A few days ago, I read an interview with Khloe Kardashian. I usually make it my business to avoid that family, as they say, like the plague, but the topic of the article was interesting. The interview was about the Kardashian sisters and how Khloe is supposedly the "ugly" sister (as we all know there has to be at least one). She said that it's difficult to maintain a healthy level of self-esteem when she is subject to a constant stream of negative comments. In fact, I recall hearing (I think it was on The Soup) someone call Khloe Kardashian the Hulk, meaning that she is a big monster.
Of course, Khloe Kardashian isn't the first female celebrity to be criticized for her looks (or perceived lack thereof). It's still cool to take jabs at Hillary Swank, Nancy Kerrigan, and Sarah Jessica Parker for looking like horses (Maxim magazine actually had to issue an apology to Sarah Jessica Parker for calling her Barbaro, the famous race horse who was put down after suffering a leg injury). And there have been many actresses and women of note who have been subject to insult because they're not "attractive" or don't fit the "ideal" of beauty.
We know that things aren't going to change anytime soon, no mater how much we challenge the prevailing wisdom or how much Lady Gaga attempts to redefine beauty with self-acceptance anthems like "Born This Way" and her ideal of the ugly-beautiful, we're still going to judge people by the way that they look. It sucks, but it's true.
This, ugly truth (if you will) of course, got me thinking... for every Khloe Kardashian, who is penalized because of her looks, there seems to be more than a few famous types who a given a free pass despite their looks. Ok, right off, I realize that the free pass primarily refers to men. Somehow, a dude can be the type of guy that, when you see him, makes you think of freight trains and dirt roads, but as long as he doesn't favor Joseph Merrick, he's got a chance of making someone's hot guy list.
My example of this phenomenon is the actor Adrian Brody.
By the way, Joseph Merrick is better known as "the Elephant Man".

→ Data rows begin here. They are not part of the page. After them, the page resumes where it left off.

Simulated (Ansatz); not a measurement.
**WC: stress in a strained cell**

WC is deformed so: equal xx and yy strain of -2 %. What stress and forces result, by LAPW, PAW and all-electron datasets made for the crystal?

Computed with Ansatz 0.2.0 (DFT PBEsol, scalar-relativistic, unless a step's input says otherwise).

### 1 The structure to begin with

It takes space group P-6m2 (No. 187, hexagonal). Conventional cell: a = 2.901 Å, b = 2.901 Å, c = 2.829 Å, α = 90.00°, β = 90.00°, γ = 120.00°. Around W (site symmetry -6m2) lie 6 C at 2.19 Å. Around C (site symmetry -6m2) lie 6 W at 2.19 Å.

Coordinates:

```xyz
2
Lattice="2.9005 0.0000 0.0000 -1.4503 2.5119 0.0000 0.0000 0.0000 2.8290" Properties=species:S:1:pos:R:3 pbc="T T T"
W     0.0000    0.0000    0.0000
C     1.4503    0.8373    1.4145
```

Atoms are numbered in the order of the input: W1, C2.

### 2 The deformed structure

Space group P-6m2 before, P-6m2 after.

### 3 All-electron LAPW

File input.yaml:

I remember watching some old footage of Rolling Stones fans back in the 60s, who said that the members of the band were so ugly that they were cute, kind of like how one thinks of a shar-pei, a dog so hideous you can't help but think it's adorable. Those fans got me thinking... maybe that's what's it. Maybe the thing is, is that there are some people who are, objectively speaking, not so good looking, that are made good looking by what they do. It's not the clothes that make the man, it's his occupation. Our looks are enhanced by what we do.
Last month, while watching the Academy Awards, I cheered as nine inch nails frontman, Trent Reznor, picked the Oscar for best original score for The Social Network. Now, as a decades-long nin fan, I am more than well aware that Trent has been (and probably still is) the object of many-a-fan's prurient fantacies. But as I watched, I thought, this guy is a dude whose looks got a boost by what he does for a living. Really. Not to cast stones at anyone's glass houses, but objectively speaking, Trent Reznor is no George Clooney. I'm sure if he worked in any other industry other than the music industry, say, for Fed-Ex or for the city planner's office, I seriously doubt that he'd have made anybody's sexy guy list. To be honest, if I saw a sparklett's man who looked that pissed off, I'd be afraid to open my door to let him pick up my empties. But it's not just him, it's alot of guys in the music business. Likewise, Barry White made his name as a sultan of love, but if he did anything other than sing and make sexy music, I'd bet big bucks that he would have had a hard time getting dates.
Hot dates, anyway.
Alas, the looks enhancing properties of one's occupation seem only to apply to men. As of yet, I have not seen a woman whose "looks" were enhanced by what she does. Which brings me back to Khloe Kardashian. She's right. It is really messed up that she's compared to her "better" looking sisters. I think that the more "unconventional" beauties like Khloe Kardashian, Lady Gaga, and Angelina Jolie (remember her looks were considered "unconventional"?) say they're beautiful, too, the more we'll get past the narrowly defined parameters of the (supposedly) ideal aesthetic. I'd like to think that eventually we, as a culture and as a species, will learn to move beyond mere aesthetics and mean what we say when we say that true beauty is on the inside.